Set in 1952 Arkansas, ”House” is narrated by 7 year old Luke Chandler, the only child in a family of cotton farmers. Faced with a labor shortage at harvest time, Luke’s father and grandfather must hire a hillbilly clan, the Spruills, as well as 10 Mexican migrant workers to help pick the crop. The de facto caste system that exists within this lowest stratum of society is memorably rendered, as is the crushing difficulty of the labor and constant worry over the weather (”We would pray for weeks for a good rain… and as soon as the ground was soaked, Pappy and my father would start watching the clouds and telling flood stories”).

Lest this sound too sleepy, like some fictionalized version of ”The Farmer’s Almanac, ” fear not: In addition to floods and tornadoes, the plot packs in an illegitimate birth, an interracial affair, and a couple of gory killings. Never let it be said this man doesn’t know how to spin a good yarn.

What’s remarkable about ”House” is the striking simplicity of Grisham’s language. Using a 7 year old’s sparse vocabulary, he creates sparklingly poetic sentences: ”For the next month I would go to the fields at sunrise, drape a nine foot cotton sack over my shoulder, and stare for a moment at the endless row of cotton, the stalks as tall as me, then plunge into them, lost as far as anyone could tell.”

”House”’s endearing cast of Southern eccentrics includes Luke’s grandfather, Pappy, who insists on driving his 1939 Ford truck at precisely 37 miles an hour; his grandmother, whose vile home remedies once put her previously constipated husband in the outhouse for two solid days; Otis, a one eyed World War I vet who lays gravel with the assistance of his pet monkeys; and 12 year old Trot Spruill, who uses his withered left arm as an excuse to avoid helping his relatives toil in the Chandlers’ cotton fields. The novel’s heavies — Trot’s dumb brute older brother, Hank, and Cowboy, a switchblade sporting Mexican — are almost as scary as ”Mockingbird”’s Boo Radley.

More alluring is Tally, Trot and Hank’s 17 year old sister, who allows Luke to watch her bathe in a local creek. Her flashes of flirtation stir prematurely complicated feelings in the boy: ”Tally at times was distant and aloof, always mysterious, always moody, and I adored her completely. Walking with her… made me feel twenty years old.”

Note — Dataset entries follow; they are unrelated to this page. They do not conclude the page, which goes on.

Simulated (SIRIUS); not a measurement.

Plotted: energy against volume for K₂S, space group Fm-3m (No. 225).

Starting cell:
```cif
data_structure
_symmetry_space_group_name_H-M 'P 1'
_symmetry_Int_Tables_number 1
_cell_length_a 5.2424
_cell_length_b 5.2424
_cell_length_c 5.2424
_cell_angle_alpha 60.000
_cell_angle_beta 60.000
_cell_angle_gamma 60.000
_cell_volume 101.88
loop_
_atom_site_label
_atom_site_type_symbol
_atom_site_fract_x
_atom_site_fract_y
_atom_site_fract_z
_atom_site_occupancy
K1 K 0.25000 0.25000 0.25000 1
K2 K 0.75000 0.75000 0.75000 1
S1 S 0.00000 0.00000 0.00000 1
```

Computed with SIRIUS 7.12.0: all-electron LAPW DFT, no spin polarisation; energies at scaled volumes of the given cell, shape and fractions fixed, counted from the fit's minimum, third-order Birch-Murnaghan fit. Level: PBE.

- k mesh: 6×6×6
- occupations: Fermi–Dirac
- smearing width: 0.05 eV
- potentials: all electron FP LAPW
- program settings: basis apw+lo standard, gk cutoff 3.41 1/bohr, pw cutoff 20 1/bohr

This is the kind of book you read slowly because you don’t want it to end. Maybe it hasn’t. On the 387th and penultimate page, as the Chandlers start a new chapter in their lives, Luke declares, ”Our adventure was now beginning.” And even as Grisham takes a break from his hugely profitable thrillers to try a more personal brand of writing, you find yourself hoping he’ll proceed on to that most crassly commercial of literary genres: the sequel.